Must Know Tips for Watering Spider Plants


Why are my spider plant leaves turning black

Water spider plants with a generous soak of rainwater when the top inch of the soil feels dry. Always water with a good soak so that excess water trickles from the drainage holes in the base of the pot. Mist the leaves with water regularly to increase humidity.

Allowing the top inch of the soil to dry between bouts of watering ensures that the spider plant’s moisture requirements are met whilst avoiding problems associated with overwatering such as root rot.

Keep reading to learn how much to water spider plants in Winter, why you should water with rainwater, not tap water, and how to establish the correct watering schedule for spider plants and spider plantlets from propagation…

How Often to Water Spider Plants

Spider plants are tropical plants that are native to Southern Africa where they thrive in relatively high humidity and evenly moist to somewhat dry soil.

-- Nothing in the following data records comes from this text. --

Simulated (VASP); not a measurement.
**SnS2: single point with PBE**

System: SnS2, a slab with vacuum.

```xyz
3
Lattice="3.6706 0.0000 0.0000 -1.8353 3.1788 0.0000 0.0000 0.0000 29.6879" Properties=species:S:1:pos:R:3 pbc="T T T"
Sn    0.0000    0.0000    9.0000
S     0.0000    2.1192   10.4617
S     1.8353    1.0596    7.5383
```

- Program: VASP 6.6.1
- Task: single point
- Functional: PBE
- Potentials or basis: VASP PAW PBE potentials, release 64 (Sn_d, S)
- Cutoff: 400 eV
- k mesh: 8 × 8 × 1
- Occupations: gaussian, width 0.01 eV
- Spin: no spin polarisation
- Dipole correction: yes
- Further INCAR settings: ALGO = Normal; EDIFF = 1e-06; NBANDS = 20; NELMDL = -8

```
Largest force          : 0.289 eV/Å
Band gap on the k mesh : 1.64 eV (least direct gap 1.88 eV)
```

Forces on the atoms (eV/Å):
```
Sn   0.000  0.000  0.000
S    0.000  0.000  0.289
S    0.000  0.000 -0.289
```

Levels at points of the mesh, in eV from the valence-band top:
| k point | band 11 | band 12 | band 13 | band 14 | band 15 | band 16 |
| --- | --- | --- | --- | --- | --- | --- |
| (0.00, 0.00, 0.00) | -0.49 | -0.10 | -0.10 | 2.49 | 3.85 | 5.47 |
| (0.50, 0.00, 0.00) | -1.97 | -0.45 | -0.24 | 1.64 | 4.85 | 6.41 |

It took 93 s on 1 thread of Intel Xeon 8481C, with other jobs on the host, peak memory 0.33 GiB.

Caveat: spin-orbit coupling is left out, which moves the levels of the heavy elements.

As the spider plant’s native environment can be dry and hot, it has special adaptions to cope with drought stress such as storing water in its thick fleshy white roots and rhizomes, which means it can tolerate some neglect when growing in your home.

To care for spider plants successfully it is important to emulate their watering and the typical soil moisture conditions of their native range.

Spider plants require evenly moist soil with the top inch of the soil just drying out between bouts of watering. Typically this means watering spider plants once every 7 to 10 days, but this varies according to your climate and conditions in the home.

This cycle of watering meets the moisture requirements of the spider plant without watering too often which promotes the conditions for root rot.

It should be noted that how often you have to water spider plants depends on several factors such as:

  • The level of humidity in your climate and the home.
  • The size of the pot (smaller pots dry out much quicker).
  • Whether the spider plant is in the direct path of an air current from air conditioning, forced air, or draughty areas of the house.
  • The capacity of the soil to retain moisture after watering.

To establish how often you should water your spider plant in the specific conditions of your home feel the top inch of the soil. If the soil feels damp or still moist then delay watering. If the top inch feels somewhat dry and you can detect very little moisture then this is the perfect time for watering with a generous soak.

Once you know how long it typically takes for the top inch of the soil to dry out from your spider plant, you can establish a watering cycle that accurately emulates the typical watering and soil moisture conditions of the spider plant’s native environment.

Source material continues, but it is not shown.